The Courts of the State of Missouri seem to have made it so clear in Springfield v. Events Publishing to allow a public governmental agency to abuse the judicial process by forcing citizens of the state of Missouri to go to court to acquire the public records that the citizen needs to scrutinize the workings of government is to thwart the sunshine law. The auditor for the state has also found as such. Costs are to be accessed against the public governmental body. To ignore the clear meaning of the statutes is to abuse the courts discretion. To ignore the rules of court is to abuse the court's discretion.
The Judgment offers no substantial evidence to support it
The trial court erred in ordering on June 19, 2002, "Defendant's Motion for Continuance and Defendant's Motion for Sanctions taken up; Evidence adduced; Defendant's Motion for Sanctions, sustained; Plaintiff's pleadings are hereby stricken; Judgment of Dismissal is entered; Costs of this proceeding, including costs associated with attempted deposition on May 21, 2002, taxed to Plaintiff. TJB" Page 34 of the Legal File. It is clear that the Plaintiff appeared for deposition before 10:30 AM on the 21st day of May 2002, pursuant to the transcript made on the 19th day of June 2002 before the trial court. The court issued no order compelling Plaintiff/Appellant to answer any question at deposition, but instead took the drastic action of default judgment to dismiss the Petition for Declaratory Judgment Arising out of Chapter 610, striking Plaintiff/Appellant pleadings and accessing cost to the Plaintiff/Appellant. The Defendant/Respondent never made a showing of prejudice. The Judgment of June 19, 2002 offers no substantial evidence to support that Plaintiff did not appear for deposition and did violate the Missouri Supreme Court Rule 61. The Judgment of June 19, 2002 is an abuse of discretion and does not serve the interest of justice.

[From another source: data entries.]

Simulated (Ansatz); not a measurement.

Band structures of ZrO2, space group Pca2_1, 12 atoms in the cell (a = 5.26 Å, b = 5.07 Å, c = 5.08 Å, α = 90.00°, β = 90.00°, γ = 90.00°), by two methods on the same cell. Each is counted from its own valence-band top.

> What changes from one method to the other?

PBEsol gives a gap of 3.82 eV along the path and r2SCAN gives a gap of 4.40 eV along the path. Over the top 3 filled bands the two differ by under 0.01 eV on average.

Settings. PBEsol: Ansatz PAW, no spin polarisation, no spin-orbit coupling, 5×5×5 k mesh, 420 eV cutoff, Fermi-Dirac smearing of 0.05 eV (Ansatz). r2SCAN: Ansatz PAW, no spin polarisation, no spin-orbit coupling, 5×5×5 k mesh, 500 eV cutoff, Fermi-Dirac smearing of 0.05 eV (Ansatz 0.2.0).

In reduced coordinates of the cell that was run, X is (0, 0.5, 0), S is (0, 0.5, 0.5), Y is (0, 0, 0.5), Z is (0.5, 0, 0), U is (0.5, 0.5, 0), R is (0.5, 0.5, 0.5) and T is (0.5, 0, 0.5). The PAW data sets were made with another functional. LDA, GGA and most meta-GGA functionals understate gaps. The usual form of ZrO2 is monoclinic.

The Standard of review is provided by the Western District Court of Appeals in Young v. Safe-Ride Services, No. WD57178 (Mo.App. W.D. 05/31/2000)"Appellate review of a default judgment sustains the trial court's discretion unless there is no substantial evidence to support it, it is against the weight of the evidence, or it erroneously declares or applies the law. Boatmen's First Nat'l Bank v. Krider, 844 S.W.2d 10 (Mo.App. 1992) citing Murphy v. Carron, 536 S.W.2d 30 (Mo. banc 1976). However, the discretion of a trial court to deny a motion to set aside a default judgment is subject to closer scrutiny on appeal than is the discretion of a trial court to grant a motion to set aside. Boatmen's, supra citing Gibson v. Elley, 778 S.W.2d 851, 853-54 (Mo.App. 1989). Therefore, an appellate court is much more likely to interfere with the trial court's decision when the motion to set aside the judgment has been denied. Id. citing Gibson, 778 S.W.2d at 854. This is because of the court's distaste for default judgments. Billingsley v. Ford Motor Co., 939 S.W.2d 493, 498 (Mo. App. 1997)."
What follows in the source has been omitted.